I. An Alliance that Incited Fear.

A. In the days of Ahaz. Ahaz succeeded Jotham, who “did what was right in the sight of the Lord,” and “prepared his ways before the Lord his God” (2 Chronicles 27: 2, 6). The reign of Jotham is described in 2 Kings 15:32-38 and 2 Chronicles 27:1-9. Apparently, Isaiah gave no written prophecy during these years. He was allowed to speak freely by Jotham.

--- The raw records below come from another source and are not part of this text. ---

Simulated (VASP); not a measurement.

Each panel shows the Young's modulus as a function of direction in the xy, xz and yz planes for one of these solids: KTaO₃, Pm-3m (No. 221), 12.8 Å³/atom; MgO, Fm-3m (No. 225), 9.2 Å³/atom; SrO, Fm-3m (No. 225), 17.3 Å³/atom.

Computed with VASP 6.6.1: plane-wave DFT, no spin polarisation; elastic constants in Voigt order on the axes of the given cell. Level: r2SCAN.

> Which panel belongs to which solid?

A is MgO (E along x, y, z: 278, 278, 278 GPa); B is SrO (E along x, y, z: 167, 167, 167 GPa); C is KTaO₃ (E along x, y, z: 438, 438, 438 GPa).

  1. Ahaz did not do what was right but followed the ways of the kings of Israel and even offered his children in the fire. He followed the ways neither of Uzziah nor Jotham but completely capitulated to the culture around him and did the “abominations of the nations whom the Lord had cast out before the children of Israel” (2 Chronicles 28:1-4)
  2. Syria and Israel had allied against Judah. Edomites and Philistines also had attacked cities and carried away captives. “For the Lord brought Judah low because of Ahaz king of Israel, for he had encouraged moral decline in Judah and had been continually unfaithful to the Lord” (2 Chronicles 28:19).
  3. In a remarkable manifestation of providential mercies and spiritual perception on the part of some leaders of Israel, 200,000 persons taken captive by the invading Israelites were treated with kindness and returned to Judah (2 Chronicles 28:9-15).
  4. In his fear, Ahaz had sought to placate his tormenters by adopting their gods and sacrificing to them (2 Chronicles 28: 23; 2 Kings 16:10-13) He was deaf to the discipline the Lord was pouring out on him and the nation. He refused to hear the words of the prophet Isaiah. He sought an alliance with the Assyrians in his desperation over the threat of Israel and Syria as well as the other attackers (2 Chronicles 28:10). They did not come directly to his aid in Jerusalem but attacked Syria in Damascus.
  5. A war on Jerusalem. -Having been successful in their campaigns against the other cities of Judah, now Israel under Pekah and Syria under Rezin sought to take Jerusalem but could not overcome the city (Isaiah 7:1; 2 Kings 16:5).
  6. The reception of fearful news. When Ahaz heard that Syria and Israel planned an attack on Jerusalem, he was extremely fearful and the city shared his fright (Isaiah 7:2). Isaiah uses the picturesque language, “His heart and the hearts of his people shook as the trees of the forest shake with the wind.”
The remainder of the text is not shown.